Barrie Kosky offers first insights into the new production of Il viaggio a Reims

“Bon voyage!” is artistic director Cecilia Bartoli’s motto for Whitsun. With her distinctive artistic curiosity, she invites the audience to discover newplaces and perspectives on this journey. She herself will make her role debut as Corinna in this dramma giocoso.

We asked the director Barrie Kosky for his concept and views on this work.

Salzburger Festsspiele Interview mit Barrie Kosky Foto: Neumayr/Leopold 21.05.2025

After having staged very successfully J. Offenbach’s Orphée aux enfers (2019), L. Janáček’s Káťa Kabanová (2022) and the pasticcio Hotel Metamorphosis (2025), Rossini leads Barrie Kosky back to Salzburg.

Salzburger Festspiele: Il viaggio a Reims is in many respects an unusual work. What’s so special about it?

Barrie Kosky: Well, Viaggio a Reims is interesting for a few reasons. Firstly, it’s the last opera Rossini wrote in Italian. This was his farewell to Italian opera, and most of the things he wrote after this were not comedies. The second thing that’s interesting is that the piece has a very interesting conception because it was written to celebrate the coronation of Charles X. It was written as a sort of celebration party piece, if you like, not a pasticcio, because that was last year. It was an opera, but it was not intended to be performed after the first series of performances around the coronation.
And then the piece was forgotten, it languished in obscurity. Although it contains some of Rossini’s best music. And it was only really until the 20th century, and only really until a number of Italian musicologists started to put the version together. That was done. And Claudio Abbado did the first famous modern musical version of the piece, that the piece suddenly became successful again. So, it disappeared for a long time.
These elements make the opera, I think, a very interesting starting point for a director and a conductor.

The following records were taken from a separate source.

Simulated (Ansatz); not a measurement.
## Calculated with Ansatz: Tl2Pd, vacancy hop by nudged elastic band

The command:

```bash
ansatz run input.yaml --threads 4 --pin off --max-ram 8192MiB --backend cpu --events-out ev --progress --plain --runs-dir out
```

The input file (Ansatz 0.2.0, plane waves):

SF: In this piece, the structure as well as the number of roles is very special. And one could maybe even discuss if it’s a real opera, if there’s a real plot. Could you say something about how you deal with that as a director?

BK: Yes, for the director, there are a number of challenges about this opera. There are amazing arias and extraordinary ensembles, that’s really what makes the piece famous, these extraordinary Rossini ensembles. The plot is very simple:
A group of people come together, they’re stuck in a hotel – perfect for comedy. We’ve seen that in Feydeau, we’ve seen that in Buñuel. When a group of people are stuck somewhere, crazy shit happens. And in a way, that was my starting point for the production. To think, okay, what the opera gives for a director is amazing possibilities, because I can invent another story, because there’s hardly any story in the actual opera. And in the case of this production, I always smelt that there has to be something Feydeauesque about it. Georges Feydeau is one of my favorite playwrights. He’s, of course, later than Rossini. He came after Rossini at the end of the 19th century. But Feydeau was really one of the instigators of what developed in the 20th century as slapstick. Feydeau invented this form of farce, this form of incredibly fast entrances and exits, of slapstick, of sexuality and slapstick – because this is always the interesting combination of people in uncompromising positions, of lovers being discovered, of people having rendezvous in hotel rooms. This is all this world that Feydeau developed that you then see in the Marx Brothers, and you see in other forms of comedy.
What I hope to achieve is that the production is a sort of delirium. A delirium of music, because Rossini’s Italian comic music is the music of delirium. Of course, it’s got lovely cantabile sections, and there’s some beautiful sections, but the overall feeling is a world almost spinning out of control. Like Offenbach. It’s exactly like Offenbach. And I think, of course, that’s a present for a director like me!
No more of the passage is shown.